It is one of many daunting decisions parents face — allowing their children to share a bedroom.

Considering that many times siblings can barely get along in any room of the house, deciding to move them into a shared space is a choice fraught with challenges and risks but also tremendous potential rewards. Sure, your kids might stay up all night playing or they might turn their bedroom into a UFC-style fighting ring but there is also a chance it will turn them into even better friends and will teach them how to coexist with another person. 

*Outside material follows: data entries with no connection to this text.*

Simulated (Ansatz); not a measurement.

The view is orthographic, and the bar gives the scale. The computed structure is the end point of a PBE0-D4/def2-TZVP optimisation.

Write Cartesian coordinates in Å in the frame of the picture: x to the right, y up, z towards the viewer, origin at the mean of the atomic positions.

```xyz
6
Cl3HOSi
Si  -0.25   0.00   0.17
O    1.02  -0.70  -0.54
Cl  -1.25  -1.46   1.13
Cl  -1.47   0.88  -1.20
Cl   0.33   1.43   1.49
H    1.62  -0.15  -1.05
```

Here are a few tips to help with the transition:

1. Discuss It

This is a decision that should be discussed at length for weeks or even months before becoming a reality. Even if your children are young they need to be aware of the pros and cons of sharing a room as well as the expectations of such a move. Everyone needs to have a voice in this process. Begin the conversation early and discuss it often.

2. Set Ground Rules

There are many questions to answer — what time is bed time? Is there a nightlight? Is the door left open or closed? What happens when one sibling falls asleep before the other? What happens when one sibling wakes up before the other? Try to plot out answers to these and other questions early in the process. That will encourage everyone to be on the same page and know what is expected.

3. Involve Them

Your children will be much more invested in the process of sharing a room if they are able to select their bedding, their decorations for the room or a color scheme that will make the room feel like their own. Give your kids some options or think of the things they both enjoy and tailor their choices to those items. If you allow your kids to be intimately involved in setting up the room, chances are they'll work harder to make the transition succeed.

4. The Room's Geography

Layout plays a crucial role in the success of siblings sharing a room. Are your kids going to sleep in bunk beds? If so, a major decision needs to be made regarding who gets the top bunk. If your kids are not using bunk beds, place their beds in specific spots in the room that will keep them apart and discourage jumping, horseplay or any other behavior you want to curb.

5. Cut Down on Toys

It might be a good idea to limit the amount of toys in the room your children are sharing. Experts say a bedroom should be used for sleeping and if you follow that advice, keeping toys to a minimum will give your children more chance to focus on rest and allow them fewer distractions to keep them up late at night. If you do have toys in their bedroom, try to make sure they are cleaned up and put away each night.

6. Trial run?

Enjoy camping? It might be a good idea to dig out a couple of sleeping bags and let your kids see what it would be like to share a room before the actual move occurs. This might be an opportunity to iron out any problems and to see what trouble spots arise.

7. Prepare for Bumps

There will be snags. Prepare for them. There might be nights of restless sleep or one child waking another inadvertently. Sleep patterns might shift. One child may not like giving up her privacy. All that you can do is to prepare yourself for any eventuality and try to make the best of the situation.

8. Assess the Results

Give the experiment a few days or weeks and keep a good line of communication with your children about sharing a room. Ask them how they feel about it and if there are any issues they're dealing with. Is there anything they'd want to change? If it's working, maybe there's a way to make it even better. If it's not, maybe it's time to find each child his own space.